On both working days, after I’d come home and slugged off my boots, I’d sit for another few hours on my laptop, doing my other job, which was the role of magazine editor. Some of you may be vaguely aware, but I work with a team of people, most of whom are based in Nashville, TN, on an online publication called Unrooted. So when I came home from days of writing copy, I’d then have to sit and edit through online content for a few more hours, as our third issue was dropping on March 1st.

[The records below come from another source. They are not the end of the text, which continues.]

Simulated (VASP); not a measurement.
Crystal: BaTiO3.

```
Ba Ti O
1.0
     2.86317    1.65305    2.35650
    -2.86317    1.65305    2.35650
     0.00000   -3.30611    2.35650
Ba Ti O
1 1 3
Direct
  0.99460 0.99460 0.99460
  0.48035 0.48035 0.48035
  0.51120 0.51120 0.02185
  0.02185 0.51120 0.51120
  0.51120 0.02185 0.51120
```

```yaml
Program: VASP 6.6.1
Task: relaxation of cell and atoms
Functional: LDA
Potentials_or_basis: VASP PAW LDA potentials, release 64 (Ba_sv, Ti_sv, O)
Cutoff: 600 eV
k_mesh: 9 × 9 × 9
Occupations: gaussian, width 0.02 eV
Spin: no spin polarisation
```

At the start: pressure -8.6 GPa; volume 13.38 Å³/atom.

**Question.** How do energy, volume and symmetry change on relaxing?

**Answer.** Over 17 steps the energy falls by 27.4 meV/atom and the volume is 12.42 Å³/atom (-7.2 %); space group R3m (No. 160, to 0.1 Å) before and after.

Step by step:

(p.s. - I'm on pages 38 & 70!)
I was busy, but I didn’t even realise I was being busy. Editing the magazine felt like fun, not work. But, at the end of the day, it was still work. I had also planned another evening of “not-work”, doing an open mic at another small cafe in Kensington on Thursday night. At the venue, it was almost as deathly cold as it was outside. I turned up with my guitar in hand and reluctantly crossed the threshold into a totally empty cafe. I was early, but, surely at least somebody would be here? The guy in charge was setting up the amp and microphone, and gave me a nod. I said hi and sat down. “You can start anytime you want,” he said. I told him I’d be ok for a few minutes, didn’t have to start straight away. Especially since there’s no-one else here but you and me, I thought. If I wanted to play to myself and one other guy I could have just told my flatmate back at home to meet me in the living room for a private concert.
After a couple of minutes, two more people entered the cafe. The guy was planning on singing tonight, bringing his friend along for moral support, oh, and apparently three more of his friends were coming, and so were his aunt and uncle. What a posse! We chatted and he told me about how he used to model for Next agency (which, I don’t know if you know, is kinda one of the biggest modelling agencies in the world). He told me about how he travelled all over the world, and how he ‘found himself’ in Cape Town and decided that he had to pursue music, he couldn’t possibly do anything else. “We’re the same,” he said to me, “you’re determined, just like me! You know exactly what you want, and you’re going out to get it!” I’m determined!? I know exactly what I want!? I must be sending off some vibes, I thought.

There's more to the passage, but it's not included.